Sir_Brennus said:
Second - You are tired of story driven rpg? Well, I'm bored of fuckers who think that non-linear gameplay is able to tell a good and coherent story, or a story at all. Look at Gothic3 - it has virtually no story and the Nameless Hero is not a character I care for. Look at Fallout (albeit a great game) - the story is minimal and I did only care for one NPC I worked with. Have you ever played a p&p game? There is a reason VtM was called a "story-telling-game" once...
Actually there is a difference between creating story and getting lead along by the DM's story.

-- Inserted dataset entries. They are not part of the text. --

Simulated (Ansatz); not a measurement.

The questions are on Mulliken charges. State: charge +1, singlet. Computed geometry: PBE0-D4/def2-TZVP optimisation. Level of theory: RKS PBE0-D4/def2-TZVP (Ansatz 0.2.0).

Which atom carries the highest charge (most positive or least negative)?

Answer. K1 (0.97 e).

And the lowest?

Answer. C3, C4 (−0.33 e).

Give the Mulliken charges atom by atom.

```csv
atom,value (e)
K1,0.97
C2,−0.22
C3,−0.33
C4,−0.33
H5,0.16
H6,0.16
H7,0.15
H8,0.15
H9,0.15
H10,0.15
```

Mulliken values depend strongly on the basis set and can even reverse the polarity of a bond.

Story can be done a lot of ways but fighting from cutscene to cutscene for "story" is pretty weak. Stories are about theme and premise. Designers give a standard save the world story, story shouldn't be weather the world will be saved or not but what it costs the characters and what decisions they make. JRPGs are able to just force your character to make decisions and sacrifice, a few Bioware games were able to at least have two path problem solving in areas.
The end of BG2 is a pretty good example, you are going to fight the bad guy but what do you give up between two options. Players probably thought more about those choices then the rest of the game put together, it brought story into gameplay. Doing things for free or for money isn't much of a choice.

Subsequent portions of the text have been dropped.